24 May: Nature review!

I was wondering how this book would be received by professional social scientists, and the first answer is out. A review from Jonathan Adams in Nature (May 2016, here) seems to find it an interesting project and a “refreshing description”. He really appreciates the need to find better ways to help evolve the careers in science, and new opportunities it opens. It’s nice to see he enjoyed reading it, even though it intersects so directly with his professional research space.

On the other side he hopes to read more about misuse of metrics. I’m really not convinced that pleas like the Declaration on Research Assessment or the Leiden Manifesto have much effect on the huge pressures I describe that bear down on the science ecosystem. They urge caution in a world that we all know about, but don’t do anything to address the realities of why this arises from the ecosystem as I discuss it. But I agree it is of course important to state these issues with metrics, and try provide guidance.

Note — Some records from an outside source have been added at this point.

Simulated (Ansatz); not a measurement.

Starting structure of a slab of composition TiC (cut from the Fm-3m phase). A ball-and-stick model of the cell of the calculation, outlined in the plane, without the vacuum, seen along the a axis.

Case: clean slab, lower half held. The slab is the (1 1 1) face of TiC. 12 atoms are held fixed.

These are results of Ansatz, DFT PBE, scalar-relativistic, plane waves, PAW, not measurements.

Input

It would be extremely interesting to understand more about how conferences do or do not drive different parts of science. Hence the need to collect more evidence on this, see the survey starting to gain large numbers of respondents – start here !

While it is interesting to have scientists read the book, I am more keen that it is science administrators, funders, politicians, industrialists, entreprenuers, publishers and all those who navigate around this system who start to pick up on it. This is the real audience I would like to influence, and they have never before had a high level overview of how science really works!